The establishment of SMSFs, the addition of new members and the commencement of pension in a fund should be exempt from the design and distribution obligations (DDO) and target market determinations (TMD) required of financial product providers, according to the SMSF Association (SMSFA).
In its submission to the government’s Quality of Advice Review, the SMSFA stated the exemption would be consistent with the original intent of the policy, reduce red tape and compliance costs for SMSFs and provide clarity for financial advisers, document providers and SMSF trustees.
The industry body noted that during government consultation on the bill that would give effect to the DDO and TMD, both the Australian Securities and Investments Commission and Treasury did not believe they would apply to SMSFs, as did the government committee conducting the consultation.
“Given the original drafting of the bill, and the fact the Senate Economics Legislation Committee made no mention of the need for SMSFs to be included, it is our belief that the DDO/TMD regime was not intended to apply to the establishment of an SMSF and financial dealings with regards to an SMSF,” the submission stated.

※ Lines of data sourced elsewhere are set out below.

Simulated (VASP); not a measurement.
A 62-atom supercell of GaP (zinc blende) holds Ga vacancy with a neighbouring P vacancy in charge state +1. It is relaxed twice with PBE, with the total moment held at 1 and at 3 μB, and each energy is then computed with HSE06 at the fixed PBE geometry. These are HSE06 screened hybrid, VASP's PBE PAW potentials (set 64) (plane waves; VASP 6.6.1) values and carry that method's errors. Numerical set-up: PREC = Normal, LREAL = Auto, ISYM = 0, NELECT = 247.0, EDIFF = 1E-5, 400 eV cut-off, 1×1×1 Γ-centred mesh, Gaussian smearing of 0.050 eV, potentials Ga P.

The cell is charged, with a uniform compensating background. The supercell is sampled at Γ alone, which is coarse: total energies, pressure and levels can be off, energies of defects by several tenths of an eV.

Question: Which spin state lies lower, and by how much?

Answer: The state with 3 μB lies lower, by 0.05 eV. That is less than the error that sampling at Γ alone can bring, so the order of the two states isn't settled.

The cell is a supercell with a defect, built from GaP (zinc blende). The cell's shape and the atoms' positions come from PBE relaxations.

The SMSFA pointed out the DDO applied to issuers and distributors of financial products that were available by issue or regulated sale and the TMD was designed to ensure products were distributed correctly and for advisers to consider when providing advice and meeting their best interest duty.
“An SMSF is a private fund and does not offer membership to the public at large. Therefore, the requirement to have a publicly available TMD as required under the legislation does not align to the principles or function of an SMSF,” the submission noted.
“SMSFs meet the definition of a financial product. However, when we look at how it resides within the DDO/TMD framework, it is a structure in which to house financial products. Those financial products will need to comply with the DDO/TMD regime obligations.
“There are no consumer or public benefits to be gained by extending the DDO/TMD provisions specifically to the SMSF structure itself.
“Rather, including SMSFs will add unnecessary complexity and cost burdens for no benefit. The logic that applies to commercial product issuers does not apply in an SMSF context as the SMSF structure is not being offered to the public at large.”
The SMSFA added that trustees were directly responsible for the operation of a fund and carried core trustee duties and obligations, but were not licensed in any way, nor did they engage in retail product distribution, although they may engage these services and acquire financial products from an appropriately licensed provider.
“The trustee’s duties and obligations ensure that the needs of individual members are appropriately considered, documented and actioned. These all align with the policy objective of the DDO/TMD obligations,” it said.
“If SMSFs are to be included in the DDO obligations, this could include unreasonable design parameters and restricted distribution obligations for trustees dealing with themselves or entities which deal with SMSFs.”